2. Introduce Popular Authors
One of the authors of this book survived the first year of teaching by reading aloud E. B. White’s Charlotte’s Web (2001). Each day, before a chapter was read, students were guided to ask questions and make predictions about what they thought was going to happen. Some days, questions and predictions took longer than the actual reading. There was little doubt that the students were well within their zones of curiosity. At the end of the day, students wrote what they suspected would happen to Wilbur the next day.
They went home excited and came to school excited. As the class moved through the book, students were thrilled to discover that White had also written Stuart Little (1974), a book about a mouse born into a human family. When Stuart Little was put on display in the classroom, students’
movement toward the book best resembled a stampede.
In addition, children wanted to learn more about spiders, the webs they spin, their sizes, and, of course, pigs, rats, and other farm animals. Rich reading naturally followed.
Through Charlotte, Stuart, and their teacher, students quickly discovered that books provide answers to important questions. Wide reading was a very natural result. Of course, White is not the only author who has helped teachers motivate students to read. The authors listed below have written one or more popular series of books.

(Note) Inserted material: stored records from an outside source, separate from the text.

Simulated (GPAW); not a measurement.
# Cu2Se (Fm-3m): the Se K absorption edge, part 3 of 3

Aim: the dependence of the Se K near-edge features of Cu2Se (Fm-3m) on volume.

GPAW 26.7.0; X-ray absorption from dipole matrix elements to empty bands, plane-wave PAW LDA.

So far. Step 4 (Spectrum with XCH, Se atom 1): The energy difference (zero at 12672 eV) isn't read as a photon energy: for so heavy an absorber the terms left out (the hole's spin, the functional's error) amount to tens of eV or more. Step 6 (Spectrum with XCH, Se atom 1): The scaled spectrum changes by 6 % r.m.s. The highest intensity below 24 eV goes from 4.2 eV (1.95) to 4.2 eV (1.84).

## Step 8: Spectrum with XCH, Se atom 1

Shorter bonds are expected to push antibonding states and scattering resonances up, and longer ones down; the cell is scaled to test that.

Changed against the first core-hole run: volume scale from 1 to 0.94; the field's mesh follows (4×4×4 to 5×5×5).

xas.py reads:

As with Charlotte’s Web and Stuart Little, after one book has been enjoyed, it is the rare child who does not want to read other books by the author. The motivation to read every book in a series is significant. The Harry Potter books are impressive examples. The following is certainly not an exhaustive list, but it does represent a rich sample of popular authors whose works are available to teachers looking to motivate students to read extensively.
Early Elementary
• Arnold Lobel—Frog and Toad books • Peggy Parish—Amelia Bedelia books
• H. A. Rey—Curious George books • Ludwig Bemelmans—Madeline books
• Jan and Stan Berenstain—Berenstain Bears books • Norman Bridwell—Clifford, the Big Red Dog books • Laura Numeroff—If You Give a . . . books
• Doreen Cronin—Click, Clack, Moo: Cows that Type and other animal books
• Marc Brown—Arthur books • Kay Thompson—Eloise books • Kevin Henkes—Lilly books
Middle and Upper Elementary • James Howe—Bunnicula books
• Beverly Cleary—Henry and Beezus and Ramona books • Jon Sciezka—Fairytale books
• Lynne Reid Banks—Indian in the Cupboard books
• Donald J. Sobol—Encyclopedia Brown books • Judy Blume—Fudge books
• William Steig—His original Shrek! book inspired the Shrek books and movies
• Paula Danzinger—Amber Brown books
• J. K. Rowling—Harry Potter books
• Lemony Snicket—Unfortunate Events books • Lloyd Alexander—Chronicles of Prydain books • Brian Jacques—Redwall books
Middle and High School
• Christopher Paul Curtis—The Watsons Go to
Birmingham—1963, Bud Not Buddy, Elijah of Buxton • Linda Sue Park—When My Name was Keoko, A Single
Shard, Seesaw Girl and other stories set in Korea • Walter Dean Myers—Monster, Somewhere in the
Darkness, Scorpions and other books depicting African American experiences
• Will Hobbs—Far North, Bearstone, Ghost Canoe and other outdoor adventure stories
• Nancy Farmer—The Ear, the Eye, and the Arm:
A Novel; A Girl Named Disaster; The House of the Scorpion and other largely futuristic and science fi ction works
• Avi—Crispin: The Cross of Lead, Nothing But the Truth, The True Confessions of Charlotte Doyle and the I Witness series
• Jerry Spinelli—Stargirl, Wringer, Maniac McGee, Milkweed and others
• Stephen King—The Shining, The Dead Zone and other works of horror and science fi ction
• James Patterson—the Maximum Ride books
3. Share Books Related to Important Events and Life Experiences
Significant news events, field trips, birthdays, holidays, the changing of the seasons, hot days, rainy days, guest speakers, and other experiences that students view as special occur throughout the school year. All are authentic reasons to read widely—not just fiction and informational books, but poetry as well. A trip to a community arboretum can inspire students to read about plants. A presentation by a geologist can motivate students to learn more about rocks.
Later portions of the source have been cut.